Imagine you have a class like Coordinate that implements a two-dimensional coordinate pair. You might want to use instances of that class in a dictionary, but the problem is that instance keys compare by identity, not equality:
>>> D = {Coordinate(2, 3): "something"} # Coordinate is a custom class.
>>> D.has_key(Coordinate(2, 3)
False
This is not what you expect: even though the two instances of Coordinate(2, 3) have the same value, they don't have the same ID and therefore Python won't treat them as the same dictionary key.
The answer to this problem is to give the class __hash__ and __eq__ methods:
class Coordinate(object):
def __init__(self, x, y):
self.x = x
self.y = y
def __hash__(self):
return hash(self.x) ^ hash(self.y)
def __eq__(self, other):
try:
return self.x == other.x and self.y == other.y
except AttributeError:
return False
Now two instances that compare equal will also have the same hash, and Python will recognise them as the same dictionary key.

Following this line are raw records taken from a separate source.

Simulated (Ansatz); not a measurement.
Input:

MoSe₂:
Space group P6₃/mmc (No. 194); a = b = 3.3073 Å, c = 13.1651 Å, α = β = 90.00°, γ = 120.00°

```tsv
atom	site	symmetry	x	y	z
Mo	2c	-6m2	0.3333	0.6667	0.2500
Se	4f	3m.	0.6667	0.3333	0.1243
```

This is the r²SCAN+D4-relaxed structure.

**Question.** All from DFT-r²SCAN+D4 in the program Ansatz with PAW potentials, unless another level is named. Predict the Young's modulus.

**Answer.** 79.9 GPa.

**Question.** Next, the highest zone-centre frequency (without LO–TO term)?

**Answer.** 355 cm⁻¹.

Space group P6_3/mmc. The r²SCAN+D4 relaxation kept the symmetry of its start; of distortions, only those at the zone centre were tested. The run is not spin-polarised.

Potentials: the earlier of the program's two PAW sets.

But there's a gotcha: unlike built-in types like int and tuple, classes in Python are mutable. That's generally what you want, but in this case it can bite you. If the instance which is the key is changed, the hash will also change and your code will probably experience difficult to track down bugs.
The solution is to make Coordinate immutable, or at least as immutable as any Python class can be. To make a class immutable, have the __setattr__ and __delattr__ methods raise exceptions. (But watch out -- that means that you can no longer write something like self.x = x, you have to delegate that to the superclass.)
class Coordinate(object):
def __setattr__(*args):
raise TypeError("can't change immutable class")
__delattr__ = __setattr__
def __init__(self, x, y):
super(Coordinate, self).__setattr__('x', x)
super(Coordinate, self).__setattr__('y', y)
def __hash__(self):
return hash(self.x) ^ hash(self.y)
def __eq__(self, other):
try:
return self.x == other.x and self.y == other.y
except AttributeError:
return False
There are a few other things you can do as well: as a memory optimization, you can use __slots__ = ('x', 'y') to allocate memory for the two attributes you do use and avoid giving each instance an attribute dictionary it can't use. If the superclass defines in-place operators like __iadd__ etc. you should over-ride them to raise exceptions. If your class is a container, you must also make sure that __setitem__ etc. either don't exist at all or raise exceptions.
(I am indebted to Python guru Alex Martelli's explanation about immutable instances.)
[Update, 2007-04-02: fixed a stupid typo where I called super(Immutable, ...) instead of super(Coordinate, ...).]